Using IGM with Hydra + Optuna + GPU Cluster Distribution

This guide explains how to use IGM with the Hydra Optuna Sweeper to optimize parameters across a GPU-based cluster, storing all trials centrally in a single Optuna study and supporting visualization via the Optuna Dashboard.

Requirements

Install the necessary Hydra plugins:

pip install hydra-optuna-sweeper
pip install hydra-joblib-launcher

These enable Optuna optimization and distributed job launching across your cluster.

Optimization Logic (User Module)

To optimize a model, you must define a floating-point variable in your Python module:

state.score = <your computed float metric>

Hydra will read this value and log it as the trial result.

Only single-objective optimization is currently supported.

📁 Directory Layout

All runs are stored under:

multirun/trial_<trial_id>/

This keeps all trials together — even when run from different GPUs or nodes.

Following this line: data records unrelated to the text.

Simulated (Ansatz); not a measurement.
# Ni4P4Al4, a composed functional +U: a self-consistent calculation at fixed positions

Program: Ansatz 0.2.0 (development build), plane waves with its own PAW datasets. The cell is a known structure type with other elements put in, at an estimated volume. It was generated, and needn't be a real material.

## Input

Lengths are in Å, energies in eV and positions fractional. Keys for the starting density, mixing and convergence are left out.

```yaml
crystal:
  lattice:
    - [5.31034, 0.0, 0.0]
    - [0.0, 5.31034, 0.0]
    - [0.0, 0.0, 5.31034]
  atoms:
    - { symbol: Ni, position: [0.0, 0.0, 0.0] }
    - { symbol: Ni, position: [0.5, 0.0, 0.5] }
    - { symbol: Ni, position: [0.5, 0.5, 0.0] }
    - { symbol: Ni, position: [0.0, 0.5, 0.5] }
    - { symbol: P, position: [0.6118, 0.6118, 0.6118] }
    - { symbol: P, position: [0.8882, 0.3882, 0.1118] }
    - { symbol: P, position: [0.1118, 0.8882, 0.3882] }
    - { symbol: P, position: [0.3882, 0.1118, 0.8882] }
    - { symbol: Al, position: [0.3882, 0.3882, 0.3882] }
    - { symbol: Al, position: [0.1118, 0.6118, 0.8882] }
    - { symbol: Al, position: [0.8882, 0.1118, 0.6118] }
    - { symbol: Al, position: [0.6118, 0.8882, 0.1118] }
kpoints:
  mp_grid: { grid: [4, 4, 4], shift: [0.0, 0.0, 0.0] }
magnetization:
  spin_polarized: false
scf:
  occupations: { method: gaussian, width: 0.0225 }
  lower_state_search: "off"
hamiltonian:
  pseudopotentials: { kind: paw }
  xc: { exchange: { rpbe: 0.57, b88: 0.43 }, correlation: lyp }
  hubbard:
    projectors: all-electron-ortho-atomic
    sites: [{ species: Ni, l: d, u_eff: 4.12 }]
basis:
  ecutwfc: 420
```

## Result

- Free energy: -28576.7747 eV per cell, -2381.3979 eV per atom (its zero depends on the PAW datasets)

An SQLite database stores the Optuna study:

optuna.db

You can visualize the study with:

optuna-dashboard optuna.db

⚙️ Parameter Sweep Config (`params_sweep.yaml`)

# @package _global_

hydra:
  sweep:
    dir: multirun
    subdir: trial_${optuna_trial_number}
  sweeper:
    _target_: hydra_plugins.hydra_optuna_sweeper.optuna_sweeper.OptunaSweeper
    custom_search_space: igm.utils.optuna_hooks.configure
    study_name: myglacier
    storage: sqlite:///optuna.db
    direction: minimize
    n_trials: 25
    n_jobs: 1
    sampler:
      _target_: optuna.samplers.TPESampler
    params:
      processes.data_assimilation.regularization.thk: tag(log, interval(1.0e3, 1.0e4))
      processes.data_assimilation.regularization.slidingco: tag(log, interval(1.0e9, 1.0e10))
      processes.iceflow.physics.init_slidingco: interval(0.025, 0.045)

core:
  url_data: ''
  check_compat_params: False
  hardware:
    visible_gpus:
      - ${core.hardware.gpu_id}
    gpu_id: 0

Launch Script (`run.sh`)

#!/bin/bash

igm_run -m +experiment=params_sweep \
  hydra/launcher=joblib hydra/sweeper=optuna \
  hydra.sweeper.n_trials=$2  
  core.hardware.gpu_id=$1

Cluster Submission Script (on Octopus)

This script launches jobs on different nodes and GPUs using tmux and ssh.

#!/bin/bash

NB=20 

for GPU in 0 1 2 3; do
  for A in 01 02 03; do
    SESSION="node${A}_GPU${GPU}"
    echo "Starting tmux session $SESSION on node$A"
    ssh node$A "tmux new-session -d -s $SESSION 'cd $T && ./run.sh $GPU $NB'"
    sleep 15
  done
done

This ensures: - Each GPU runs NB trials - All trials contribute to the same Optuna database - Easy monitoring via tmux attach -t <session_name> per node

📊 Dashboard

To visualize the optimization progress and find the trial_000123 name for any run:

optuna-dashboard optuna.db

If you don't want (or have issues) to install locally, you may use the Optuna Dashboard, just drop you optuna.db file in th browser.

The dashboard shows: - Best parameters - Objective value per trial - Parameter importance - Parallel coordinate plots - ID of the run to retrieve where outputs are stored

⚠️ Notes

Multi-objective optimization is NOT supported with the current TPESampler. Only direction: minimize or maximize (single-objective) works.
optuna_trial_number in the hydra.sweep.subdir ensures each trial has a unique, identifiable folder like trial_000001, trial_000002, etc.
Parallelization is achieved using hydra/launcher=joblib and dispatching jobs manually via SSH+tmux.

Example Folder Structure (After Run)

multirun/
├── trial_0/
│   └── .hydra/
│   └── log.txt
│   └── result.json
├── trial_1/
│   └── ...
optuna.db